Facebook has been hit with a £500,000 fine by the UK’s data protection agency for the Cambridge Analytica scandal earlier this year. For context, Facebook’s overall revenue was $40 billion (£31 billion) last year according to Statista.
While the fine may be seen as a drop in the ocean, it’s the maximum amount the Information Commissioner’s Office (ICO) could impose before GDPR came into force.
The ICO said the Cambridge Analytica scandal, which allowed the firm to harvest the data of up to 87 million Facebook users through a quiz game created by a developer, was a serious breach of the law.
Once Cambridge Analytica had acquired this information, it used it for targeted political advertising in the US.
‘Between 2007 and 2014, Facebook processed the personal information of users unfairly by allowing application developers access to their information without sufficiently clear and informed consent, and allowing access even if users had not downloaded the app, but were simply ‘friends’ with people who had,’ the ICO said in a statement.
‘Facebook also failed to keep the personal information secure because it failed to make suitable checks on apps and developers using its platform.’
The ICO found that more than one million UK users had data harvested by the quiz. ‘A company of its size and expertise should have known better and it should have done better,’ said Elizabeth Denham, the UK’s Information Commissioner.
The General Data Protection Regulation (GDPR) which came into force on May 25th, allows authorities to impose greater fines.
Serious violations of GDPR can attract fines of up to 20 million euros or up to 4% of global turnover, whichever is higher.
Julian Saunders, CEO and founder of personal data governance company PORT.im, said: ‘Facebook can count its lucky stars that this fine was levied under the old rules and not under GDPR.
If it was the latter they would have been looking at a fine in the tens of millions.
‘In any case, the ICO has clearly drawn a line in the sand regarding the systemic misuse and abuse of personal data,’ he told Metro.co.uk.
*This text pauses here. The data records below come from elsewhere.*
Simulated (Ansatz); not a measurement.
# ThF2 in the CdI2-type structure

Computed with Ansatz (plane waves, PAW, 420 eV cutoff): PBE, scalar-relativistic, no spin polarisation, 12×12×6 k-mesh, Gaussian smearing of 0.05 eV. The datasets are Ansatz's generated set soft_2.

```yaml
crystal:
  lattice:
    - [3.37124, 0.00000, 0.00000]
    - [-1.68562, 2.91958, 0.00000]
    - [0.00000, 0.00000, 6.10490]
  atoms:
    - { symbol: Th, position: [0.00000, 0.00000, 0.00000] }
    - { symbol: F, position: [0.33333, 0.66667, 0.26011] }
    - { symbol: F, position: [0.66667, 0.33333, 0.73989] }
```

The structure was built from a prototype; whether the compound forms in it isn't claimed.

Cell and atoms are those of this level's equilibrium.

‘This should act as a wakeup call to every organisation that if they are caught breaching GDPR they could face fines that will severely damage their business.
If that isn’t enough of a deterrent, business leaders need only look at the damage to Facebook’s brand in the wake of Cambridge Analytica.
‘A seemingly invincible company has been substantially weakened by a loss of consumer trust because they have had such a cavalier approach to collecting and using personal data.
‘GDPR compliance has slowly slipped off the agenda of many organisations after it came into force in May.
This case shows the dangers of complacency. I hope that business leaders have taken note and will renew their efforts to protect the personal data that they are entrusted with.’